If you drink enough mocha, you will come to realize that some are indisputably better than others. But, once you account for differences in quality, you have to admit, there’s a sort of sameness about them: espresso, bittersweet mocha sauce and steamed milk for a sweetly satisfying coffee. It almost makes you feel sorry for baristas. Why shouldn’t they get to experiment with flavors the way brewers do? Brewers incorporate coffee in their brew in several ways: mixing beans into the malt build, infusing during barrel aging or straight up cut the beer with cold press. With so many kinds of coffee and beer and so many ways to commingle them, no two hybrids are created equal. With that in mind, we have selected five mocha beers for our to-go flight, Peaks and Pints Pilot Program: Mocha On the Fly.
Peaks and Pints Pilot Program: Mocha On the Fly
Firestone Walker Nitro Merlin Milk Stout
5.5% ABV, 27 IBU
Nitro beer was originally popularized as a way to mimic the classic British cask ale experience, which is known for delivering a thick creamy head and an ultra-smooth mouthfeel with less carbonation. When a nitro beer is poured, it is pushed through a dedicated “sparkler” nozzle on the tap that sheers the liquid and knocks the nitrogen out of solution. Firestone Walker Brewing Co.’s Velvet Merlin oatmeal stout transforms into a mindblowing mouthful when it becomes Nitro Merlin Milk Stout, at least to Peaks and Pints Office Manager Jess Madsen. Nitro Merlin is her favorite beer. She digs the milk sugar in the Nitro Merlin Milk Stout, which is similar to adding cream to dark roasted coffee, but it’s an oatmeal stout with ribbons of French silk chocolate and mocha latte richness.

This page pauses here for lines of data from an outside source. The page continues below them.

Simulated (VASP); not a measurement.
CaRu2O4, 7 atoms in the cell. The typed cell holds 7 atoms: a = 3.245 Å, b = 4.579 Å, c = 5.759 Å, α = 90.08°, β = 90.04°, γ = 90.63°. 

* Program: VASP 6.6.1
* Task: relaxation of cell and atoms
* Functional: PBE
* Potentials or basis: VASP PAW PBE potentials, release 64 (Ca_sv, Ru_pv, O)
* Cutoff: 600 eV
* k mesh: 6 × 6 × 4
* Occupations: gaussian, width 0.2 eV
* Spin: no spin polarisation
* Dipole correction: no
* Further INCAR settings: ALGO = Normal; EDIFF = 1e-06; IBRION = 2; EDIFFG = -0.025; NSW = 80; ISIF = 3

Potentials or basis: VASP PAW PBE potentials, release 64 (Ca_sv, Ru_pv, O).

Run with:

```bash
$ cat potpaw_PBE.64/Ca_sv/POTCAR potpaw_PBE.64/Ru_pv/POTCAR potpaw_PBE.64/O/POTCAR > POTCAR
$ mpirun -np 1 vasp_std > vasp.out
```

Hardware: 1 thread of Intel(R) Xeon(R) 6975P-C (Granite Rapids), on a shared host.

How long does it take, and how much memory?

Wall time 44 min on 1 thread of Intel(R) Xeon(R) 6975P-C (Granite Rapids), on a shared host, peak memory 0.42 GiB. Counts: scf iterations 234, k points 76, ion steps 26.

Grand Teton First Mug Mocha Porter
5% ABV
Like your first mug of coffee on a cold winter day, Grand Teton Brewing First Mug Mocha Porter will warm you up. This beer is brewed with fresh Alpine Air Coffee, locally roasted in the brewery’s hometown of Victor, Idaho, with a 25 percent Ethiopian and 75 percent Columbia blend. Brewed with 2-row, Marris Otter, Chocolate Rye, CaraMunich 3 and Victory malts, expect With abundant chocolate, plum and coffee flavors.
Stone Xocoveza
8.1% ABV, 50 IBU
Stone Brewing hosts the American Homebrewers Association Rally — a people’s choice-style homebrew competition at their annual AHA Rally in Southern California. During the Rally, attendees have the opportunity to sample beer from dozens of homebrewers and vote on their favorites. The winning homebrewer’s recipe is replicated by Stone on a commercial scale, distributed around the country, and entered into the annual Great American Beer Festival Pro-Am Competition. In 2014, San Diego homebrewer Chris Banker won with what would eventually be named Xocoveza for the Holidays and New Year. The inspiration came from Mexican hot chocolate combined with coffee. This imperial mocha stout is brewed with coffee, pasilla peppers, vanilla, cinnamon, nutmeg and a generous amount of Stone’s in-house made chocolate.
Epic Son Of A Baptist
8% ABV, 60 IBU
Epic Brewing’s Son of a Baptist is a coffee imperial stout. It is not barrel aged like its father, Big Bad Baptist; instead its flavor profile is designed to highlight the complex and often unique flavors of small batch coffees. Peaks and Pints scored the Highwire Coffee Roasters version, which means the Oakland coffee company gave Epic their Bauhaus blend, adding bittersweet chocolate to the full and intense taste of dark malts and coffee.
The Bruery So Happens It’s Tuesday
15.3% ABV, 22 IBU
Black Tuesday, Oct. 29, was the fourth and last day of the stock market crash of 1929. Investors traded a record 16.4 million shares. They lost $14 billion on the New York Stock Exchange, worth $205 billion in 2019 dollars. During the four days of the crash, the Dow Jones Industrial Average dropped 25 percent and investors lost $30 billion. Today isn’t Black Tuesday, obviously, but rather it’s Peaks and Pints Pilot Program: Mocha On The Fly and So Happens It’s Tuesday bourbon barrel-aged imperial stout brings up the rear. The Bruery’s So Happens It’s Tuesday, the little brother to the Placentia, California brewery’s momentous Black Tuesday Imperial Stout, named in honor of the great stock market crash of 1929. “So Happens It’s Tuesday is similarly dark and delicious, but in a more affable format, reminding us that there is always a bit of good to be found within the bad,” according to The Breury hype. Pouring silky black with a small tan head, this dark and delicious bourbon barrel-aged imperial stout is packed with dark roast malts that give a classical mocha coffee character with well-defined hints of plum and liquorice all enriched by sweet burnt sugar, a touch of vanilla, smoke, oak and, of course, bourbon. The tasting concludes with a beautifully judged bitterness.